Sunday, 20 February 2011

Cycling is part of my life.

SSE with thick mizzly mist today, winter in Cornwall. As the mist lifts the colours of the seascape are magnificent but so are the sounds of the sea and the freshness in the air. I lie in bed at night just listening to its rolling thunder. In Big Sur Jack Karouac tired to write the sounds of the ocean, I never thought he did it justice. He was listening to the Pacific, a very different place to the stormy Atlantic. The sound of our beach doesn’t resemble Penzance’s a few miles down the coast where the shush of the shingle gives it a respiratory lisp: Ours is a mile of sand and just pounds away.   

The two big passions of my life are cycling and ornithology. Cycling came into my life via my elder brother, ornithology via my father.

My bother pointed out in 1962 that an English cyclist called Tommy Simpson had come 6th in the Tour de France and worn the coveted yellow jersey. For reasons I can not fathom I was hooked from that moment onwards. We all rode bikes and we raced around but I never joined a club or ever rode an official race. I won two very unofficial races in my entire career but many thousands of virtual races in my head, mostly highly prestigious European ones.

In those days it was hard to follow the European professional racing as with virtually no GB riders in Europe there was no media coverage. However I discovered that Georges Bookshop on the top of Park Row in Bristol sold foreign magazines and intermittently one called Mirroir du Cyclism appeared on the rack. It was all in French but full of wonderful black and white photos of the great men. I stared at the pictures, cut them out and stuck them on my wall and finally learnt to read French, something which in years of school I failed otherwise to accomplish. I think it had something to do with motivation, an attribute few French teachers especially Colonel Shallow managed to achieve in me. He slept most of the time whilst we quietly watched not daring to wake him. Then came Cyclingweekly which I bought for years keeping track of the smalltime English professional scene and finally some races made it to TV. As I didn’t have one I had to spend time lurking outside TV shops on various High Streets so I could watch the five or ten minutes of silent races.
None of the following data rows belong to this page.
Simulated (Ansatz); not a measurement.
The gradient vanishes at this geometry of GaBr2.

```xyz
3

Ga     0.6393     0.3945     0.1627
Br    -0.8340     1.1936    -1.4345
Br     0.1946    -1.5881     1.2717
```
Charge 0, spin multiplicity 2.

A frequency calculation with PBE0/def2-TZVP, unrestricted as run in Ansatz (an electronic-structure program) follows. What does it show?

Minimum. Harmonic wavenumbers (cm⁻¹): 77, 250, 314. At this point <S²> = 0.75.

Simpson’s Cycling is My Life was my bible. Family summer camping holidays in France became odysseys to bike shops in search of a fabled woolen Peugeot BP jersey. I eventually discovered a jersey, alas a year after Simpson died on Mount Ventoux. I bought it and my parents could relax. My prized possession, I wore it so proudly on English roads on my yellow Claud Butler.

When my son, named Tom, (the name was chosen by my partner,) showed an interest in cycling I was very keen to help. I supported him and delighted as he rose through the ranks to a European professional, riding along side some of the biggest names of the day in the very races I had won when a schoolboy dreaming in black and white.

But then disappointment set in as I learnt a different story to the one I had imagined for so long.  The glamour appeared to be just a chimera, the inner soul rotten to the core; many of those greats had feet of clay. I stopped watching or taking much of an interest. I stopped watching the Tour as, to my mind, the biggest fraudster of the lot won it numerous times. I spent my energies supporting the sport at grass root level as I couldn’t walk away from it. My son who had dropped out of the pro peleton came back in at a less contentious level under a manager who treated his riders with respect. I became interested again. I enjoyed the racing again. I know that there is a problem but I just accept that now, it’s one that runs deeply through all professional sport. I don’t condone it, I just shrug and get on with it, accepting the murkier side as part and parcel of the human condition.

 I’ve now been retired a couple of years and having exorcized teaching from my system was wondering what else I could do. And what happens? The job as assistant manager at a pro bike team comes my way, starting at the Tour of Taiwan in mid March and running all season. I love cycling as a sport, always have done, I’ve put a lot of time and effort into it but hadn’t expected this to happen. Now I’m to be an integral part of it all. I can’t wait. I’ve been watching from the road side since 1962 now in 2011, I’m on the road.